To the Editor:
Salado residents should be alarmed by the precipitous increase in property taxes over the past three years.
Specifically, the Village’s tax rate has increased from $0.12 per hundred dollars of valuation in 2013 to $0.54 in 2016 for a 350% increase. The largest part of the increase ($0.34 per hundred of valuation in 2016) is attributable to the passage of the $10,000,000 Waste Water Bond in November 2014 and funded in August 2015. Since there has been no appreciable action (and no actual construction) to date, the taxpayers of Salado are paying $1,500/day in debt service with no related benefit.
The Village Board of Aldermen (BOA) sold the passage of this bond on the basis that increased sales tax revenues would service the debt and not create a tax increase to residential property owners. This obviously has not been the case, and in my opinion will not be the case in the future. In fact, the BOA can triple the property tax rate again to a state law limit of $1.50 per hundred dollars of valuation and reportedly have stated that they will do so if needed.
According to the Tax Appraisal District of Bell County, approximately 21% of the residential homeowners are exempted from increases in property taxes by age or disabilities. So it follows that the remaining 79% of the homeowners must bear 100% of the property tax increases. Property tax exemptions based on age or disability is standard throughout the state so the heavy weighting of taxes on under age 65 homeowners is just a fact of life.
What is not a standard practice is the action by the BOA in 2008 to grant a 20% tax exemption to homestead property owners. This placed an undue property tax burden on commercial and non-homestead property owners. In 2008, the village had a nearly non-existent property tax rate so the 20% exemption really was a mute issue. With the current tax rate, this is no longer a mute issue but one that will be costly in terms of prospective second home and commercial property buyers in the village now and in the future. One of the unique things Salado has to offer is a resort type environment that could be attractive to second home (non-homestead) buyers. This punitive tax on non-homestead property owners will discourage this type owner (many of which are seniors that are on fixed incomes and are tax conscious).

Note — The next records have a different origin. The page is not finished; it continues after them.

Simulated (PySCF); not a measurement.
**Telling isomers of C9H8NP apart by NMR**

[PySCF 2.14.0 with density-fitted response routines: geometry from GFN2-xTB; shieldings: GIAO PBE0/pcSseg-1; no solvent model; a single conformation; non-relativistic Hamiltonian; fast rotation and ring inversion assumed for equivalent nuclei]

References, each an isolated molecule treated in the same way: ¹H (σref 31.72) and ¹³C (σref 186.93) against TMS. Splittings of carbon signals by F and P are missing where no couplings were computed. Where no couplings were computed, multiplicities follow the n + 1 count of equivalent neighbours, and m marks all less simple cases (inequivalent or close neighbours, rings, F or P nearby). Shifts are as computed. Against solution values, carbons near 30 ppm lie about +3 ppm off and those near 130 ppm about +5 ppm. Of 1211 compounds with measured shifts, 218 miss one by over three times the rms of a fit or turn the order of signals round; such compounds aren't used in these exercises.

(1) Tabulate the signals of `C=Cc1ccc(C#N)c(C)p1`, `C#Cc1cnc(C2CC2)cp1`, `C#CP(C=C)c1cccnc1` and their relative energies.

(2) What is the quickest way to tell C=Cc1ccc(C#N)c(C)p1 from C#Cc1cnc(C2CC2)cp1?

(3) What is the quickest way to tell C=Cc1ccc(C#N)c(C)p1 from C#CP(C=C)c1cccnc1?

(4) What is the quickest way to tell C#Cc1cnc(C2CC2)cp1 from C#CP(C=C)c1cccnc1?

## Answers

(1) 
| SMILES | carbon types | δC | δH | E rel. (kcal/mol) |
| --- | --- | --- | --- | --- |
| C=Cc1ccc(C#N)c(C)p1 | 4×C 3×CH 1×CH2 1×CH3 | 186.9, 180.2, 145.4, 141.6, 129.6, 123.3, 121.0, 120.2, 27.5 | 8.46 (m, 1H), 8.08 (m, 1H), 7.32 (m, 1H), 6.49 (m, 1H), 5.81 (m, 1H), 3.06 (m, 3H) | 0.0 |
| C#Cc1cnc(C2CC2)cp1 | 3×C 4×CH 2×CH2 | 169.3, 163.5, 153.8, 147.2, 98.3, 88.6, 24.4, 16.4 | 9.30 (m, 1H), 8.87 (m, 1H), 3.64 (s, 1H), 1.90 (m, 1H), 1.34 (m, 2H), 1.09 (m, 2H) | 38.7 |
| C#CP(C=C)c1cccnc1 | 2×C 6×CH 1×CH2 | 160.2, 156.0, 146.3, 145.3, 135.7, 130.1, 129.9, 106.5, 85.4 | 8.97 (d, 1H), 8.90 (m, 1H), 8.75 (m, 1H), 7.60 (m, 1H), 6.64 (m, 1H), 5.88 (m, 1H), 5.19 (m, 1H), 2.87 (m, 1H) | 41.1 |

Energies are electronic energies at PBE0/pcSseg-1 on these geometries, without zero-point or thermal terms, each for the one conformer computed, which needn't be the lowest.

Most cities would love to have the opportunity to attract second home owners for the simple reason that they are typically more financially viable (they spend more money), they buy more expensive homes and they do not have children to educate. It seems incomprehensible that the BOA would want to continue to discourage second home owners and the related economic benefits they bring to the community in terms of property values and retail sales. Temple is the only other municipality in Bell County that has such an exemption. Further, Salado is probably one of the few municipalities in the state with such a tax exemption. The placing of this tax burden on non-homestead property owners may have seemed like a good idea in 2008 when village property taxes were nearly non-existent, but now it is very short-sighted and causes many unintended negative consequences. The BOA should move immediately to eliminate this punitive tax.
The most alarming thing about the tremendous increase in property taxes over the past three years is not where they are, but where they may go over the next three years and beyond. There have been no increases in village services to residential property owners that warrant any increase in property taxes, much less the lofty increases we have actually experienced. In fact, we do not have many of the services that other municipalities have that enjoy the same, or lower, tax rates, i.e. a paid 24-hour fire department, 24-hour police department, residential sewer service, city owned residential water service, code enforcement, parks and recreation, an adequate residential street maintenance program and a first class city administration building.
For many reasons, providing sewer service to commercial/retail property owners is a good thing. However, financing the cost of the sewer services on the backs of residential property owners was not a good thing. Again, the rationale for selling the passage of the bond package to residential homeowners was severely flawed. In my opinion, the prospect of increased sales taxes paying for the sewer system was never realistic and certainly is not now that a significant amount of the bond money has been spent with no construction started. A basic tenet of municipal taxation was violated with the passage of this sewer bond: property owners that are provided a municipal service and benefit from that service financially should be the ones that pay for it. This is the case in just about every municipality in Texas. However, in Salado, the startling fact is that roughly 75% of residential homeowners of the Village of Salado will get to pay for the lion’s share of the sewer system without any material compensating benefits.
Sincerely,
Kent L. Bass
To the Editor:
Contrary to some opinions, the disannexation initiative is not about retaliation or retribution. Instead it is intended to inform all citizens of what we consider to be the mismanagement of Village resources as well as personnel management and the ineptitude of the current Board to accomplish anything. It is also an effort to explain where these irresponsible activities are leading our community in terms of future taxes and the pocketbook results for all the taxpayers in our Village. Cogent points are as follows:
• The Village can increase your tax rate from the current .5412 cents per $100 to $1plus. Based on the current debt they will be forced to raise taxes again in the immediate future. After adding all other county taxes you will be paying the same rate as Belton and Temple. Below are noted the services these communities provide that Salado does not.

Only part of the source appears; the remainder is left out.